Sometimes the problem comes from the business’s own deficient practices. In other cases, the customer or client has elected, or has become unable to, pay the debt.
Regardless of the reason, processes that make payment more efficient and convenient have higher rates of payment collections than businesses that struggle with accounts receivable.
Business Issues That Interfere With Resolution of Unpaid Invoices
Some businesses use traditional paper-based accounting processes that have existed since the era when Christopher Columbus sailed the ocean blue. Though a slow process compared to modern mobile invoicing apps, for example, if done right, businesses should generally have fewer problems than those ill-equipped to perform accounting and business administration on their own.
Digital accounting programs and invoicing apps can reduce rates of non-payment simply by making invoicing more convenient for both businesses and their patrons. But they will only enjoy benefits if they use a well-designed system and understand how to apply its beneficial features.
In most cases, problems from the business’s end of the invoicing process stem from a lack of professional-grade ability on the staff or with ownership. As accounts receivable gets more complex with business growth, functions related to billing often cannot keep up with the challenge.
Poor Accounting Systems
Whether the accounting system uses traditional processes or modern technology, those administering them must manage them properly. To be efficient and productive, the owner or staff should research and apply best practices and follow them rigorously, including accurate, comprehensive, and legible record-keeping on professional templates and other resources.
When a customer or client disputes a bill, in many cases the status of the accounting system can make or break a business’s case that it deserves payment. Poor record-keeping on the business’s part can lead to part or all of the bill being voided in court.
This problem may seem similar to that of poor accounting, but it involves wider issues. Inadequate accounting can prevent an invoice from getting paid.
Dysfunctional billing could result in the bill never going out in the first place. It could also result in errors that reflect poorly on a business’s professional reputation or, even worse, result in the invoice not holding up in a court dispute.
Problems do not only occur when businesses stick to the tried and true paper-based systems. When companies make the decision to modernize, they should be careful of which invoicing system they select.
The wrong invoicing systems can bring a number of problems, including, but not limited to:
- Overly restrictive caps on use
- Unnecessarily complicated design or function
- Poor tech support
- Inability to use in remote areas without cell service
- No way to process payments automatically directly from a credit or debit card
- Wrong features or functions for business needs
- Overpromises and underdelivers
While the right mobile invoicing app can serve as a huge boost to bill collection needs, the wrong one can frustrate and confuse.

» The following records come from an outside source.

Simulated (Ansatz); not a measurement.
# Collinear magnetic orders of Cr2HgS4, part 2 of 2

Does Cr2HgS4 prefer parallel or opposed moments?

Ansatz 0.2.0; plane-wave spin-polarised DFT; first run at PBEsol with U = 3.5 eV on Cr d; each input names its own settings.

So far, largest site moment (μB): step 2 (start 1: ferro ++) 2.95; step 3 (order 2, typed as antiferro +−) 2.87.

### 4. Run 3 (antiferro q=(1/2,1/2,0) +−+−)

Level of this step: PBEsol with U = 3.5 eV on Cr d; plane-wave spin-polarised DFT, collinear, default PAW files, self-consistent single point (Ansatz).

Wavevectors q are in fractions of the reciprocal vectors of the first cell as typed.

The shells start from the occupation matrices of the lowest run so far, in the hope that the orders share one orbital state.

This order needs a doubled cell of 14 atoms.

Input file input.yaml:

Another issue that can prevent effective invoicing and payment lies in that of communication between the company and patron. Experts advise that agreements about billing from the outset include written documentation whose applicable provisions are faithfully reflected by the invoice.
If the business does not communicate payment expectations, including amounts, when they are due, and a brief, but accurate, noting of charges, this can cause problems. Some will stem from confusion, but others will occur when debtors perceive a potential legal avenue to escape their obligations.
Invoices should also have a clear time frame established for payment, usually 30 to 45 days, but sometimes as many as 90.
Traditional Accounts Receivable Practices May Slow Payment, or Even Result In Unpaid Invoices
Even the most well-structured and organized accounts receivable department that uses traditional invoicing will see their payments come more slowly, at least in relative terms.
As businesses adopt technological improvements, such as mobile invoicing apps, they will see their rates of payment improve. Especially when they select a more comprehensive app with business-friendly features, they can almost instantaneously send invoices and receive payments.
When the Problem Is the Customer Or Client
More often than not, the onus of payment issues involves issues with the business patron more than in-house problems. Sometimes due to financial problems, but other times because of unethical practices, businesses will resist paying some or all of the bill as long as possible.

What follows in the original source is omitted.